Just curious if anyone prays for unrealistic or silly things...something similar to what I pray for.
I am consumed, even SICK with the thought of aging. Not because I fear death, but because life was so incredible being young. Experiencing things for the first time!
I often pray that one of two things could happen. Either to be young again, go back in time, or to be given another opportunity at life from start to finish. I find myself wishing and hoping that heaven is nothing more than simply being in the same state of mind as a child.
How I wish I was 13 years old again. Though I doubt many people would want to live the life Ive lived I wish I could do it all again just to experience the few good things that have happened.
To be innocent, without worry and responsibility. Most of all to be ignorant to so much evil and controversy and human suffering and the pain of life. Total absence of any of the million things that consume our minds as adults.
No thought at all to "survival" Our parents took care of that.
Oh what I would do to be there again. To look up to my father or my grandfather with such admiration and trust.

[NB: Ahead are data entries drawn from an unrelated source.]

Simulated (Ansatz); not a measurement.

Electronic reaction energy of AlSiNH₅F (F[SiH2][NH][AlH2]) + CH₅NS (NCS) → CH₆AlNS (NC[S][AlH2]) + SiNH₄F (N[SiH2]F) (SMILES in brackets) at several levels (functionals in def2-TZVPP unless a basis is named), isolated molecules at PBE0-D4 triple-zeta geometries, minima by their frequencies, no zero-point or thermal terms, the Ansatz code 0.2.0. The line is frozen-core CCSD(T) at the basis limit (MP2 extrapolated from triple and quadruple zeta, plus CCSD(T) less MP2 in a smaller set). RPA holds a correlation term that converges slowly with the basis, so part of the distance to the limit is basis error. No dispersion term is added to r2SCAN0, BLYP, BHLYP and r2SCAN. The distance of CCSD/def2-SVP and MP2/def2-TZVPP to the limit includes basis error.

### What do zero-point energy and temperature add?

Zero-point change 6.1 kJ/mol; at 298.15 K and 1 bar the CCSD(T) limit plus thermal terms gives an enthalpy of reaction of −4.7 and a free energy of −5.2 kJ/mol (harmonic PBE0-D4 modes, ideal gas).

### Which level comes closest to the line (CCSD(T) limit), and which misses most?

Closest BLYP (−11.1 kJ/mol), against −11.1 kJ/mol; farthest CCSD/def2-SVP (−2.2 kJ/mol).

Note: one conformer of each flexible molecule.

To sit by a river, with my feet in the water, laying in the sun and resisting the last dose of sleep only due to being afraid to miss any of the incredible feeling. To have absolutely nothing to do but to look at the sky, and the trees and the water and feel as present and unaffected as those things are.
To get so much joy out of such simple things as a box of sand and a toy dump truck

Or to be so disappointed that the sun is going down because youre having such a good time with it there.
Would it be a miracle? Could it be any more of a miracle than what god is capable of?
Its funny but I have so many more important things to pray for and give praise for but I always find myself asking god "if its possible, let me do it all again...please!"
Just thought Id share that. I hope heaven is similar if not the same as life when youre a child. I'd be perfectly content to be there.